Ocwen Financial Corporation, parent company to PHH Mortgage Corporation and its subsidiary, Liberty Reverse Mortgage, posted a net loss of $40 million for Q1 2023, an improvement from the $80 million net loss posted in Q4 2022. It’s a loss the company attributes to a $39 million reduction in unrealized mortgage servicing rights (MSR) fair value, which stems from lower interest rates.
On the other hand, the company’s reverse mortgage performance posted gains, leaders said in a Thursday morning conference call on quarterly performance. Both reverse mortgage servicing and origination posted gains, with origination posting a profit.
Ocwen’s overall performance
Ocwen Financial CEO Glen Messina said during the call that he is pleased with the performance of the company’s “balanced and diversified” business model, which is increasingly focused on the reverse mortgage business.
In addition to origination, reverse mortgage servicing and subservicing are a key element of Ocwen’s portfolio, and these segments showed gains, according to Messina and Ocwen CFO Sean O’Neill.

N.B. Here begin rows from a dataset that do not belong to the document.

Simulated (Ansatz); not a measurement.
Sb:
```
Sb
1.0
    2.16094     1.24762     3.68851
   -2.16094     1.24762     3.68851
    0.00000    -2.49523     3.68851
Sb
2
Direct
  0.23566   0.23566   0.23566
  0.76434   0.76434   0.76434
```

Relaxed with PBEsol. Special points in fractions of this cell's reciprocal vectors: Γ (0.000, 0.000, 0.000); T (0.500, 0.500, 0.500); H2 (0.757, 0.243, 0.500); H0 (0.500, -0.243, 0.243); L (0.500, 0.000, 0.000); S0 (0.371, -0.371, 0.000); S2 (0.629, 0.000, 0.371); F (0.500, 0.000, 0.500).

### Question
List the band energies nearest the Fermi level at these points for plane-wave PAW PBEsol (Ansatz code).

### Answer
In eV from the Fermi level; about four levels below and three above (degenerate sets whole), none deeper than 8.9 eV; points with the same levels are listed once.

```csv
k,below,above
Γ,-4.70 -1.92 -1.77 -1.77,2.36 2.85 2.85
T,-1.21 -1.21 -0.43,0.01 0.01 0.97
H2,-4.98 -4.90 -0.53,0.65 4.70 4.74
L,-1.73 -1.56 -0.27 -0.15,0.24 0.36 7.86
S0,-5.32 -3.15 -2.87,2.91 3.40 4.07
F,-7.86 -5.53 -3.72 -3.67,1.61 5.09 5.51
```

“We produced solid results in the first quarter, driven by our balanced and diversified business, cost management actions and strong performance in our servicing segment,” Messina said. “We delivered adjusted pre-tax income of $6 million for the quarter, a $2 million dollar improvement versus the fourth quarter of 2022. Our first quarter results reflect improved servicing performance partially offset by headwinds from lower industry origination volumes.”
Should an economic recession take place, Messina said the business model diversification should help weather the storm.
“Our operating performance and proven capabilities have supported material growth in forward and reverse subservicing,” he said. “We believe our emphasis on growing subservicing and owned MSRs also helps mitigate our exposure to liquidity demands due to advancing requirements in the event of a recession.”
Ocwen has also demonstrated leadership in the areas of forward and reverse mortgage servicing, according to Messina.
“In reverse, for our clients where we have assumed managing claims collateral to support HUD assignment claims, we have driven a 23% reduction in aged assignment claims and a 56% increase in loan assignments,” he said.
Reverse mortgage business
MSR valuation declined for Ocwen in Q1, but that was not the case for reverse, according to O’Neill. Forward MSRs posted a net loss of $47 million for the quarter, while reverse MSRs performed more favorably.
“The reverse MSR gained $7 million in the quarter as reverse MSRs are a natural hedge to the forward MSR,” he said.
On the servicing side, however, both forward and reverse are trending toward profitability, and the “result was a positive $30 million — or up $5 million from the last quarter — of adjusted pre-tax income,” O’Neill said. “Reverse servicing also improved by 16% quarter-over-quarter, primarily due to better ancillary fees as we improve claim filing processes for the Ginnie Mae HECM reverse loans and saw better tail securitization gain.”
While lower volumes in the origination segment continue for both the forward and reverse sides, unlike the forward side, reverse posted a profit in Q1.
“The reverse channel in origination created a small profit for the quarter, and is showing momentum in new application volume heading into the second quarter, as well as adding new clients,” O’Neill said.
FAR subservicing deal
O’Neill noted in the call the deal struck between Ocwen and Finance of America Reverse (FAR) to provide subservicing for the lender.
“We also won a major new client in the reverse space and should see those MSRs — or hope to see those MSRs — start to board later in the year,” he said.
A shareholder asked Messina about the recent Ocwen/FAR subservicing agreement, and Messina replied that while the company is optimistic about what it could mean, there won’t be tangible results until the close of the current quarter.
“We’re excited about the subservicing agreement we just executed with the Finance of America Reverse,” he said. “I think we stand ready to serve them and deliver value for them. I’d say the agreement is hot off the press, so to speak. We’re still working with FAR to determine what, when and how much of [their] subservicing volume comes our way, but we’re going to continue to work with them. And once we get a closer read on it, we’ll certainly provide an update in our next earnings call.”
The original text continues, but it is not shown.